If Tattoo Ink Could Speak, What Would It Say?
On this Yom Hashoah of 2021/5781, my thoughts turn to one of the more haunting symbols of the Holocaust: the death and concentration camp tattoos. I have embedded in my memory, the numbered tattoos I have seen on the forearms of my grandparents and many other Holocaust survivors; for them it is both a painful reminder of what they endured and a testimony to their survival.
Any student that has been part of my Holocaust education course over the years will have studied with me the 1933 article, Wear it With Pride, The Yellow Badge. It is one of the first pieces we reflect on as we engage in conversation about names, identity, and religious symbols. On April 1, 1933, German Jews were required to publicly display a yellow Star of David on their clothing. In the article, printed in the Jewish newspaper the Juedische Rundschau, the author implores the Jewish community not to allow the new requirement to dishonor them, but rather to be utilized as an opportunity for reawakening and pride:
April 1, 1933, can become the day of Jewish awakening and Jewish rebirth. If the Jews will it. If the Jews are mature and have greatness in them… It was intended as dishonor. Jews, take it up, the Shield of David, and wear it with pride!…
Symbols have the power to mark, identify, and single out a group of people by the color of their skin or the religion they practice. They can be utilized positively to share messages of hope, values, morality and the teachings of a rich tradition and heritage. They can also be utilized to manipulate, torture, and humiliate. In the case of the Nazis, we know very well the intentions of marking the Jewish people with a yellow “badge.”

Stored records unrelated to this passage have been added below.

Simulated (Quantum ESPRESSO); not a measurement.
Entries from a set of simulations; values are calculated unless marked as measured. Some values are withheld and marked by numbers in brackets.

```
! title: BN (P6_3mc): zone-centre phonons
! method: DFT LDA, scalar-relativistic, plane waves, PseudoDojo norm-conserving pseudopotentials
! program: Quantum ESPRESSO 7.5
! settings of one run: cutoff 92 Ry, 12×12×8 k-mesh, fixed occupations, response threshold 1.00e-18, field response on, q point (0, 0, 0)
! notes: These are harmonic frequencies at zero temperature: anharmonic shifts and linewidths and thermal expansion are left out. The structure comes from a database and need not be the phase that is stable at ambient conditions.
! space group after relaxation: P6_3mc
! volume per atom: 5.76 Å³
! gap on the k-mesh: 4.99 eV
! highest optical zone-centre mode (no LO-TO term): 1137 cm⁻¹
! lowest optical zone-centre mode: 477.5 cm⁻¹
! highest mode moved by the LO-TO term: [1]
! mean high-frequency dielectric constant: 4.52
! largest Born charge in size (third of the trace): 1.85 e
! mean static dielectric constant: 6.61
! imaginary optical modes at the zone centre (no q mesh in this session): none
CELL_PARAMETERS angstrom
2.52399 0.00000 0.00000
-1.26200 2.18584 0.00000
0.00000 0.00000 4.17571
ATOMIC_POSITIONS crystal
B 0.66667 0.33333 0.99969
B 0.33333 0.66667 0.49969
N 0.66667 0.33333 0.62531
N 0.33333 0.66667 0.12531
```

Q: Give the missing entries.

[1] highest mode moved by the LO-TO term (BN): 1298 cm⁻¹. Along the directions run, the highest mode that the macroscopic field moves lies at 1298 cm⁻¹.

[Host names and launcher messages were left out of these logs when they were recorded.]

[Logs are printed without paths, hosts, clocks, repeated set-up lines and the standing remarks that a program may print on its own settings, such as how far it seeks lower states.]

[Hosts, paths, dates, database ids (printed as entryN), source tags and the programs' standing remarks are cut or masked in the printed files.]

I recently finished reading The Tattooist of Auschwitz: A Novel, and among the many episodes that stirred my emotions and thoughts were the numerous descriptions of how the tätowierer (German for tattooist) carried out his “job” at Auschwitz. Although the tätowierer put in his best efforts to apply the tattoos as sensitively as he could, taking care to avoid inflicting as much pain as could be expected of him, it was the act of giving the tattoos to countless prisoners that caused me to shudder and reflect on how a few droplets of ink and a needle were fashioned into weapons that stole the names and identities of millions of humiliated prisoners.
If the tattoo ink could speak, what would it say to us?
Perhaps it would ask for forgiveness of those who survived and those who were murdered for having been utilized as a tool of psychological torture, physical pain, and enduring haunting memories.
Perhaps it would scream out to the descendants of those were tattooed to remind them not to take for granted their own identity and heritage, that being a Jew is not a crime, it is a privilege.
Perhaps it would urge Holocaust deniers and revisionists to pause for one extra moment before opening their mouths to consider what having that ink and needle might have felt like going into their own skin, and to what end?
Perhaps it would comfort the Holocaust survivors to consider their own survival, reminding them that the inked number in their skin could never completely eradicate the fighting spirit that motivated them to push on for just one more day.
Perhaps it would beckon the world to take more notice of modern day “tattoos” that are tearing away the identities and names of minority groups and vulnerable members of our societies.
But maybe, just maybe, on this Yom HaShoah of 2021/5781, the ink tattoos are there to tell us how much darkness and suffering humanity is capable of bringing into the world and the lives of others, and in turn, how much light and hope humanity is capable of bringing into the world and the lives of others.